A hit film that pokes fun at Westernized Egyptians has managed to anger Israel and the American University in Cairo as well as point up deep differences in this Arab country's society.
"Saidi at the American University," tells the story of Khalaf, a bumpkin southern Egyptian who wins a scholarship to study at the university whose students - many from Cairo's upper class - are known for their Americanized attitudes.The "saidi," the Arabic word for a southern Egyptian, runs into trouble from his first day. Wearing a tie and yellowish suit, he draws giggles from fellow students in casual college dress.
"Did you fall into a mustard jar?" one asks Khalaf.
But audience reaction, as reported in the Cairo press, has turned the tables on the students' derision - with cheers for Khalaf and boos for his detractors.
Both film and reaction speak to the contrast between upper middle class Cairenes who go to bars and American fast-food restaurants and the vast number of Egyptians who are conservative Muslims.
Khalaf - definitely in the second group - doesn't drink alcohol, speak English to fellow Egyptians or dance with girls. In his hometown of Sohag, Khalaf never saw men and women dance together.
Some who have seen the film feel that Khalaf is the real Egyptian while the university's students represent an alien culture.
Whatever the reaction, the film is so popular that tickets must be bought days in advance.

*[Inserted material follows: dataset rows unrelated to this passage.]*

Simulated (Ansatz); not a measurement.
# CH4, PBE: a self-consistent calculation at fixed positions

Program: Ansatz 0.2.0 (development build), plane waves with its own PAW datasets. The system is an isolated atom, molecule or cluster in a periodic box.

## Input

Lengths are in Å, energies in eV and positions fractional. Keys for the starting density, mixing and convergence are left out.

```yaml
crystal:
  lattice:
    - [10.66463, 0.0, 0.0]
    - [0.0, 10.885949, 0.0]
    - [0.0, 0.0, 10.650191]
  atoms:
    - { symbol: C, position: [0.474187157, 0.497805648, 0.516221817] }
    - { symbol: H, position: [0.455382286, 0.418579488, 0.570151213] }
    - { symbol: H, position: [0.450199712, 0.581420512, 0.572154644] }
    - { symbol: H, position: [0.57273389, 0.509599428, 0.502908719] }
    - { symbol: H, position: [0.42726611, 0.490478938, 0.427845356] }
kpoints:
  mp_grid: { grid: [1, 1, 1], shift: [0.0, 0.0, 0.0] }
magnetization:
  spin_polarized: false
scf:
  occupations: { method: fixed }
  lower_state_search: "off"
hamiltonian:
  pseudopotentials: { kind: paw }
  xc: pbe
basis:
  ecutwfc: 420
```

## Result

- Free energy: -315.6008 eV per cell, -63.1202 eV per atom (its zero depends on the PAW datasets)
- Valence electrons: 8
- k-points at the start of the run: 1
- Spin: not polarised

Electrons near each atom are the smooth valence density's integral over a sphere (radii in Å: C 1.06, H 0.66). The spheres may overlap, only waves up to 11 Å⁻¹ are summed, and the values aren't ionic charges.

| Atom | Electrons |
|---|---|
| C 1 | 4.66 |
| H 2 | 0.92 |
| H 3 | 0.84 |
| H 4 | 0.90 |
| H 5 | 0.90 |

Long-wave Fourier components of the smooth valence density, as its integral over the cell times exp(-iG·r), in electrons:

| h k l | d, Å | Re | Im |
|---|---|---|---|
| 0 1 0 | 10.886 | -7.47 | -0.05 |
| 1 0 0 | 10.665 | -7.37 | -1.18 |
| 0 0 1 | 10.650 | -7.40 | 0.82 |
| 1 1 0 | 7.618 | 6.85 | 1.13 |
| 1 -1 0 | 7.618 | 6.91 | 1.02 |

The American University in Cairo, which was founded in 1919 and sees itself as having educated generations of Egyptian society, sued to stop distribution of the film using its name. But it withdrew the lawsuit this week after the filmmaker said he intended no harm to the university.
The movie's main scene also angered Israel. It shows an anti-Israeli demonstration on the 50th anniversary of the Jewish state earlier this year.